E30 Recaro Seats in E21

“We’re going to do what they say can’t be done.” – Jerry Reed, Smokey & The Bandit.

I’m determined to replace my E21 Recaro seats with the Recaro sport seats out of an E30. There’s nothing wrong with my E21 Recaros; they work perfectly fine and are comfortable. But the E30 Recaros are more supportive and comfortable and I’m a little nervous something will happen to the E21 seats (they’re quite valuable).

Lucky for me my car came with a set of original seats with sliders. And I have a set of beat up E30 Recaros to take apart.

From my basic Internet research there is at least one major hurdle to overcome – the E21 floor is uneven thanks to a raised section of raised sheetmetal on the outboard side. There is also an inboard raised section but it’s lower than the outside.

There is a 2″ difference in height between the factory seat rails to level the seat base. The people who have installed E30 seats have cut this sheetmetal section out, then bolted the E30 seat rails to the floor. But I’m not OK with that kind of semi-permanent modification.

Here are the methods I have come up with –

Plan A: install a matching raised section on the inboard side and bolt the E30 seat sliders to each section.

Result: this would make the E30 seat too high. The E30 seat will always sit higher than the E21 because there is a 1.5″ gap between the seat base and the seat rail (the E21 has no gap). I have to keep that in mind with any work I do.

Plan B: bolt the E21 sliders to the E30 seat base.

The E21 slider rails are simply bolted to the metal seat base with small machine screws.

The E30 rails use a combination of large bolts and sheetmetal pins to secure the base to the sliders. The backrest and seat rake adjustments are part of the attachment to the sliders.

Result: the E21 sliders interfere with either the rail for the backrest or the lever for the rake adjustment.

I could install the E21 sliders if I disable one or both seat adjustments. But it will be awkward without them. The goal should be a full install without losing any function.

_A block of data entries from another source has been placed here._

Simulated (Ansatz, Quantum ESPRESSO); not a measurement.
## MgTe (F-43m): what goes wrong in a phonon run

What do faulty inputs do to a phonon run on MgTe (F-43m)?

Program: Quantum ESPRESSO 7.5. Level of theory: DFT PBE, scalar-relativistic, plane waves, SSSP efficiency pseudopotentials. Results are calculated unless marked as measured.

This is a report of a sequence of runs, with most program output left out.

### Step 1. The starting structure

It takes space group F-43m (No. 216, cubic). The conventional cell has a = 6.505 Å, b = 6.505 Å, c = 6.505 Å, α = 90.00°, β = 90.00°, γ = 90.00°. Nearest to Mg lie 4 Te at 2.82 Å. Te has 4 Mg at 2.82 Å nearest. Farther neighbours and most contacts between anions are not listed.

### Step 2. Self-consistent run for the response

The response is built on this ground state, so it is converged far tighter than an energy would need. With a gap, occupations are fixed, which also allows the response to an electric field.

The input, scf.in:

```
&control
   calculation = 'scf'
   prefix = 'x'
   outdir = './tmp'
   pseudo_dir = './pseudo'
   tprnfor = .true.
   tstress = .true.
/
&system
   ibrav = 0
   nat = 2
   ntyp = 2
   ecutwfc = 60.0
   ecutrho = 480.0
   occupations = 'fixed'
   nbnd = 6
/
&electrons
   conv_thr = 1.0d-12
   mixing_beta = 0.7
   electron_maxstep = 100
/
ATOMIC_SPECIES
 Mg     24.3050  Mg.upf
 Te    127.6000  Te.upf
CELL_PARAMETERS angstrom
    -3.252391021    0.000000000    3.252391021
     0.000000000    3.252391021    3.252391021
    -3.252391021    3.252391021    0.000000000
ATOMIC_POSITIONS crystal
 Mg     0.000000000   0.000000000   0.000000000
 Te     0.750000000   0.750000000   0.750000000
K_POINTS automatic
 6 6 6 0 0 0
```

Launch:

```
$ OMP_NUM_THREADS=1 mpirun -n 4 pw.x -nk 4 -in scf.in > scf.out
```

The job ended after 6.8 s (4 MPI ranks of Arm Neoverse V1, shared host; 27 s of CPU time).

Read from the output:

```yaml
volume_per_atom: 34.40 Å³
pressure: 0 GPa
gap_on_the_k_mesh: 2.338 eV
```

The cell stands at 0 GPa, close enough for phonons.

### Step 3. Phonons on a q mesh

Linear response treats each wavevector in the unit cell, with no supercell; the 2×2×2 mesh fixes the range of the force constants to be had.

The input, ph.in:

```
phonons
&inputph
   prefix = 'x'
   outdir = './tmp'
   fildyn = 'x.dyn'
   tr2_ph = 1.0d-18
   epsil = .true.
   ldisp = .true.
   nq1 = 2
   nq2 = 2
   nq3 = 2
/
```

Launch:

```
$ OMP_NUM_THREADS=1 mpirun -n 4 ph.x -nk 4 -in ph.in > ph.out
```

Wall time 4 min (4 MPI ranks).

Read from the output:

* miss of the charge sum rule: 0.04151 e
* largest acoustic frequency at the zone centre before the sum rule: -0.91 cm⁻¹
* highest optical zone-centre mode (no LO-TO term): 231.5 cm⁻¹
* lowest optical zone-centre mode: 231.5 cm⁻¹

Also – the width between the E21 seat sliders is 42.5cm (16.75″) and the E30 is 41.7cm (16.4″). So even if the sliders did bolt to the E30 base, they would be too narrow to then fit to the floor.

I really like the idea of using the E21 sliders because they are a direct fit to the floor, solving the biggest problem. So I need to find a way of attaching the E30 seat to the E21 sliders

Plan C: bolt the E21 sliders to the floor as factory, then use a thick steel adapter between the sliders and the E30 seat. If I design the steel plate correctly it will clear the adjusters for the backrest and rake.

Result: TBD

Plan D: use a floor mount (Wedge Engineering or Planted) for a racing seat with the E21 sliders or a set of racing seat sliders. Recaro racing sliders are 16″ wide.

Result: TBD

There’s no deadline for this to work. But I’m determined so check back again for updates.

E30 Recaro Seats in E21

Hazard Switch Blues

The weakest link in the E21 failed on me tonight. A lot of electrical components run through the hazard switch (it has 15 connections on the back). When the switch fails, it’s a brownout for your E21. Luckily I was carrying a spare.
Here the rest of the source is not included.